US Labor Against the War says “it is time to invest at home”
A broad coalition of influential labor organizations and leaders is urging the Obama administration to avoid any steps that would escalate tensions with Iran, which allegedly poses a nuclear threat in the near future. US Labor Against the War—which is independent of U.S. unions but affiliated with scores of unions and labor councils around the country — is alarmed both by the potential for a catastrophic U.S. or Israeli attack on Iran, and the resulting drain on resources needed to rebuild America’s economy.
The USLAW statement highlights the human costs of yet another U.S. assault, but also stresses how an attack on Iran would rob U.S. workers of the resources needed to rebuild an economy still wracked by high unemployment and falling wages.
USLAW declared in a statement last month:
the AFL-CIO National Executive Council said in its statement on jobs and labor’s agenda on August 3, 2011: “There is no way to fund what we must do as a nation without bringing our troops home from Iraq and Afghanistan. The militarization of our foreign policy has proven to be a costly mistake. It is time to invest at home.”
…the budget crises at federal, state and local levels and their devastating consequences for working people make all the more urgent reductions in U.S. military operations and expenditures, and the transfer of those funds to meet pressing domestic needs…
Yet momentum continues to build for an attack on Iran, with Republican presidential candidates taunting the Obama administration as insufficiently tough toward Iran and supposedly hostile to Israel.
“We’re urging the administration to pursue diplomacy and avoid any precipitous steps like those that got us into the wars with Iraq and Afghanistan,” said David Newby, the past president of the Wisconsin AFL-CIO, which is affiliated with USLAW. It “has shown some understanding that a war with Iran would be disastrous, but the rhetoric of [Secretary of State] Hillary Clinton has been disturbing.”
Current evidence indicates that Iran does not pose a nuclear threat. As Commondreams.org recently summarized the results of a major investigation,
The report, citing breaking intelligence from current and former U.S. officials, outlines the less than dramatic realities of Iran’s nuclear program, running counter to many U.S. and Israeli claims that Iran has imminent nuclear weapon capabilities. Such had been the desired justification for a joint attack on Iran.

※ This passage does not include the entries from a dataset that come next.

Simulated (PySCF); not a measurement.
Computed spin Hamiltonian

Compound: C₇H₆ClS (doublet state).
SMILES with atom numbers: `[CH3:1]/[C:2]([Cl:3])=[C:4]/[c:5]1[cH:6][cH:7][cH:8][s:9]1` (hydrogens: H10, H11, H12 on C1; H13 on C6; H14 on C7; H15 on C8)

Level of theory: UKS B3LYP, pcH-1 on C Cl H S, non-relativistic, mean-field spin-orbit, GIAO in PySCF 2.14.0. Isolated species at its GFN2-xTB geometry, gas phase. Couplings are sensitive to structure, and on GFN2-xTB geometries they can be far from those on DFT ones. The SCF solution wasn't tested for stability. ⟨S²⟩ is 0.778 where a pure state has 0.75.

“Yet we’re being told that the threat from Iran is imminent,” Newby said. “It’s so much like the lead-up to the Iraq War,” which was paved with misleading and distorted intelligence reports asserting that Saddam Hussein possessed ‘weapons of mass destruction.’
The outcome was a war that destroyed much of Iraqi society, fractured the nation along religious lines, and caused the deaths of 4,486 Americans and “the death of hundreds of thousands of innocent civilians, including a half-million children,” the USLAW said.
Still, even mainstream elite publications like Foreign Affairs publish calls for yet another conflict in the Mideast.
An attack on Iran by the US or Israel would unleash disastrous results across the entire region, said Newby. “The whole region would be in turmoil, with potentially huge risks for Israel.” This is a concern that even the ultra-hawkish Israeli Defense Minister Avigdor Lieberman has admitted.
USLAW includes several international unions — the Amalgamated Transit Union, Communications Workers of America, United Electrical Radio and Machine Workers — and a variety of state and local AFL-CIO councils and dozens of union locals. Its mission is to be “the organized voice within the labor movement for peace and new priorities.”
The organization’s Iran statement was sent to Congress and the White House, along with its affiliates, the AFL-CIO and Change to Win.